Richmond Community High is below both the state and district averages in terms of the percentage of its students who are eligible for free or reduced-price lunches. On average, 32 percent of students in Virginia are eligible for free or reduced-price lunch programs, while 31 percent of Richmond Community High students are eligible. At the district level, 67 percent are eligible.
ProPublica's analysis found that all too often, states and schools provide poor students fewer educational programs like Advanced Placement, gifted and talented programs, and advanced math and science classes. Studies have linked participation in these programs with better outcomes later in life. Our analysis uses free and reduced-price lunch to estimate poverty at schools. We based our findings on the most comprehensive data set of access to advanced classes and special programs in U.S. public schools — known as the Civil Rights Data Set— released by the U.S. Department of Education Office for Civil Rights.
Richmond Community High offers 11 AP courses, and 27 percent of students participate in those classes.

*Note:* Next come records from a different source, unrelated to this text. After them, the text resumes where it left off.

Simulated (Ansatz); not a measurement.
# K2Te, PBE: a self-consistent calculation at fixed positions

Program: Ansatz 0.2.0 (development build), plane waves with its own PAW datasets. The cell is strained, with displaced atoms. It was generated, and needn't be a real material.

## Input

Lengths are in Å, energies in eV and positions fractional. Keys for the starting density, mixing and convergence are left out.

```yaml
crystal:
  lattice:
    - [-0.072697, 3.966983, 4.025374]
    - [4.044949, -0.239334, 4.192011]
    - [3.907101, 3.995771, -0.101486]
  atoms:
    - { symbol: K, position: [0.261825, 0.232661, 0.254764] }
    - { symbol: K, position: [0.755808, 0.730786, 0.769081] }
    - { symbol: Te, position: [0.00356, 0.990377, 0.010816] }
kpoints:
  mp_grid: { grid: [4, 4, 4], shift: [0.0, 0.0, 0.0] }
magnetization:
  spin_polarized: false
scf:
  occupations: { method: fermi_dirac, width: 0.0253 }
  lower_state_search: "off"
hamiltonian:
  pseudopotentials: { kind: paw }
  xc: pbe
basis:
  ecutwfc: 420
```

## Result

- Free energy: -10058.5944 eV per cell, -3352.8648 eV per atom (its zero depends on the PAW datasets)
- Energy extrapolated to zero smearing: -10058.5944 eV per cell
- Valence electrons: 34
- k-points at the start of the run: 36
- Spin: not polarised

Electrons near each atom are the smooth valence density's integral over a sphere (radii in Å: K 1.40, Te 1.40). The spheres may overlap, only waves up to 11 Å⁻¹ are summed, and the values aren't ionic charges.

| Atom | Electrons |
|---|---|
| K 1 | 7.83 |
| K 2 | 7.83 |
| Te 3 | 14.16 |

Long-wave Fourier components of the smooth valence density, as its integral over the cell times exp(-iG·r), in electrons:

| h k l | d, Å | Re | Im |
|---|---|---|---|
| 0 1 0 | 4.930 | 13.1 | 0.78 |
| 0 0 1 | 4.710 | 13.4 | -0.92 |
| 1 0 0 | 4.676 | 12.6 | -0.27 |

Richmond Community High has an enrollment rate of 35 percent for math classes, and 12 percent of students take chemistry. The enrollment rate for physics at the school is 6 percent, and the gifted and talented program has a participation rate of 98 percent.
Armstrong High School, also in Richmond, Va., is a higher-poverty school than Richmond Community High, with 65 percent of its students eligible for free or reduced-price lunch. The school offers nine AP courses, and 4 percent of students are enrolled in those courses.